Four takeaways from the Bossing It webinar

It’s not every day you get to be part of a webinar with four inspirational businesswomen, but that’s what I got to do last week. Taking part in the Fabulous ‘Bossing It’ webinar series, I spoke about the challenges and opportunities of being a woman in business with Baroness Karren Brady; Yemi Penn, founder of WSquared, F45 training and Yemi Penn Consulting; Penny Streeter, founder of A24 Group and Liv Conlon, founder and CEO of The Thought Leader Method.

Akin to myself, the other women on the panel started their businesses with very little, some even describing their starting point as rock bottom, and it was their entrepreneurial spirit, their drive, passion and motivation to have something of their own which took them from nothing to everything.

“Before success, you can face temporary defeat or complete failure. The key is to put one foot in front of the other and keep going” – Karren Brady

In the short space of an hour, not only did I truly click and connect with all of the women I spoke with, I became part of an incredible community that shared the same values and ethics as me for our future female entrepreneurs. If I could list them all, I would, but we’d be here for an incredibly long time, so instead, I have summed up four of my key takeaways that inspired me, will continue to motivate me as my business journey continues and, I hope, will be that small nudge you need to realise your potential as a businesswoman.

“Get out of your own way”

This mantra is one of my own, but the women on the panel said so many things that resonated with me on this that I had to share.
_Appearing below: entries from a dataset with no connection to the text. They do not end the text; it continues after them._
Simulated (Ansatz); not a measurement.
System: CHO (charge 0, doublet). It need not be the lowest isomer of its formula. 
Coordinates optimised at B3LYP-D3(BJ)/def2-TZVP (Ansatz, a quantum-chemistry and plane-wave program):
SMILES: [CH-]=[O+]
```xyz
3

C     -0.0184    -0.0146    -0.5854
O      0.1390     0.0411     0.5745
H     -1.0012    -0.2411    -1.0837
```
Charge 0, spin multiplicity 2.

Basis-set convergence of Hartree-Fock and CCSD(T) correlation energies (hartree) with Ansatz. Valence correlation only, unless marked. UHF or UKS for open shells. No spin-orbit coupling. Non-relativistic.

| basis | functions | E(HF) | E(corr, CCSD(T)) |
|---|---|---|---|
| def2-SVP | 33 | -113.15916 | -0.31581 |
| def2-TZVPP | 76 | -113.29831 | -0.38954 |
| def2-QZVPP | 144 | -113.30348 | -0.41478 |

It’s incredibly easy to get wrapped up in your own head as an entrepreneur, especially when it comes to insecurities and imposter syndrome. I know it took me so many years to learn that when those thoughts began creeping in, I literally had to pull myself from my own head or I’d begin to sink under the weight of expectation.

“Close your eyes and take the leap, and also close your ears” – Penny Streeter

I couldn’t agree more with Penny on the above, your thoughts are your own worst enemy in business and sometimes the only way to overcome them is to shut your eyes and jump. But your thoughts and feelings aren’t only generated by the little voice inside your head, they’re also created because of others, especially those who are quick to judge. But again, this is all about you stepping out of your own way. You won’t be able to silence the trolls or the bullies, the only thing you can do is shut your ears to negativity and not allow yourself to drown in a pool of self-doubt. Whether it’s your own thoughts, or the unwarranted thoughts of others, move out of your own way and take hold of the path that you want to walk down.

“It’s okay to be ambitious”

Ambition is an incredibly loaded word, it’s hard-hitting, it conjures up images of success, strength and valour but, for many, when imaging ambition personified, it’s more than likely that the image would be male. Sadly, women are still judged for being ambitious, we’re labelled ‘pushy’ or ‘demanding’ or even ‘unfocused on our maternal paths’ if we even hint at wanting to harbour success for ourselves.

What I would say to that is, ‘so what?’ Yes, women are allowed to be demanding and pushy, we are allowed to put ourselves first from time to time and we most certainly are allowed to have the same dreams as our male counterparts. As Karren Brady so rightly said during our talk:

“Ambition is about not settling for anything other than what you want. It’s about having the energy and the drive to go after it. I hate it when women are scared to call themselves ambitious”

“Defy gendered expectations”

Adding to the above, ambition is also not a synonym for non-maternal or selfish. Some of the businesswomen I have met over the years, including those on last weeks’ panel, are incredible because they have harnessed the skills, motivation and care to be both successful for themselves and raise families.

“I’m a woman – what’s your superpower” – Baroness Karren Brady

But what’s most important from this discussion is that there’s no need to choose anymore, you can be both an incredible leader and a mother if you want, or you can just be a bad-ass CEO or just a bad-ass mother. What women are finding, now more than ever, are the opportunities to take hold of their own careers and lives in whichever way they desire, which is a world from where women were only half a century ago. However, our fight for equality is far from over.

“We’ve come far, but not far enough”

Women have gained huge momentum in the business world, there is an incredible emphasis on diversity and inclusion, and we are aware that no longer can our FTSE100 or our C-Suites be run solely by white men. However, whilst we know all of this, we’re still yet to implement the equal split our nation so desperately needs.

“Nobody was interested in my view or helping me. In sales pitches, the people would look past me, looking for the man doing the presentation” – Penny Streeter

Also, as very rightly said by Yemi, women still carry a weight of expectation to be a supporter or a caregiver, to be a background shadow instead of a shining light at the forefront. And this view comes from centuries of ingrained, intergenerational thoughts and processes which women in the 21st century, and beyond, are beginning to undo.

“We are dealing with centuries of women who are behind the scenes, to undo this we have to look and listen to women who have jumped” – Yemi Penn

With more panels of strong, driven, open and honest women who aren’t afraid to share their failures, shout about their success and challenge the ongoing patriarchy of the male-dominated business world, only then will we begin to see not only a more equal world but a world that allows women to thrive in as many roles as they so choose, instead of having to pick between one or the other.